What do you think your biggest break or greatest opportunity has been so far in your musical career?
I walked into Sarit Centre one day and asked if I could see the organizer of Kenya Music Week so I could perform. Mike told me slots were full but he asked me if I could MC the event and see how it goes. I have MC’d what is now the ONGEA Eastern Africa Music Summit for 8 years and most of opportunities I have encountered are as a result of that one opportunity.
How much creative control do you have over what you play?
I work on most of my music in tandem with the band. They dictate what sounds better as they are the pros. When it comes to writing and recording, I go it alone most of the time. I’m currently learning to be more open in my creative process.
If you had a chance to change something in the music industry what would it be?
I would change the whole channel of music discovery if I could. The greatest Kenyan artists barely get to mainstream media. I wish they could. I wish there was a bigger way that art could play a role in modern day Kenya
You have played with many different bands (Afrology, Trifecta, Fused) but are you at the stage in your life where you can have a band that’s your band?
I work with a specific group of people now. There’s a band director who decides what we do with the shows and the sound, etc. He dictates who plays under him.
What is your favourite type of music and is it different from what you play now?
My favourite music is Jazz. Very different from what I actually do. It soothes my mind and eases my troubles.
What are your other interests outside of music? What do you do to relax outside of music?
I dabble in advertising and some visual art but my greatest and most energy consuming activity is my current quest to be a semi professional biker.
What keeps you going as a musician?
Music never stops. My biggest joy is knowing that I’m creating sounds that will exist even after I do not.
Where would you like to see yourself within the next five years as an artist? What are your long term career goals?
In five years I will be rapping, playing the sax, touring and trying to sell my 5th album. I have been thinking of actively documenting some aspects of the art so I might just be on radio or TV telling people what good music is out there.
If you were to perform with anybody/group in the world, either dead, alive who would it be? (You can name a couple of people)
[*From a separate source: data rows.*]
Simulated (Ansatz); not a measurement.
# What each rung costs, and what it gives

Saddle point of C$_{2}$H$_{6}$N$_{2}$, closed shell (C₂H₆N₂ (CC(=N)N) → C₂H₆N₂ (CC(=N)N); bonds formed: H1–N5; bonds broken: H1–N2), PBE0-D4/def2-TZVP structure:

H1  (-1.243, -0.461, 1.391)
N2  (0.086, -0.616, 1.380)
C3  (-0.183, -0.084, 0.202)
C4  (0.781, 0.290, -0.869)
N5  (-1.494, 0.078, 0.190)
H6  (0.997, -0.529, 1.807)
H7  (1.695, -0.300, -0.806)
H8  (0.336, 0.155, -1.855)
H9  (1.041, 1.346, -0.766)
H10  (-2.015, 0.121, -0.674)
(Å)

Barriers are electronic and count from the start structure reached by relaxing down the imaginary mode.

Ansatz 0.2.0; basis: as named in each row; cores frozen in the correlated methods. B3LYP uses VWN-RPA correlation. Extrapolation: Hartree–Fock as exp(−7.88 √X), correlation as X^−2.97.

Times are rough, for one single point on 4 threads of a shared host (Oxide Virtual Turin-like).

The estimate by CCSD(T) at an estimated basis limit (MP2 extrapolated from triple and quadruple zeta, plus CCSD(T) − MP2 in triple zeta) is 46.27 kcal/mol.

First, close your eyes… Imagine a 40-piece orchestra playing Until The End Of Time by Tupac Shakur. Tupac himself pauses the music and says, “Ladies and Gents, coming to the stage, straight from Kenya… Jemedari!” *crowd goes wild*
Realistically though, I would love to rock a stage with Dan Aceda, Makadem, Tetu Shani, June Gachui and Maureen of Elani.
What are your up to date performance plans? New releases? Tours? News
I’m doing a series of shows called Suits And Mics. The latest series is slated for Saturday 16 July at the Michael Joseph Centre at 6PM. I have some awesome friends coming through and there will be lots of music to experience. I shall also be using this a feeler session for some content off my upcoming album.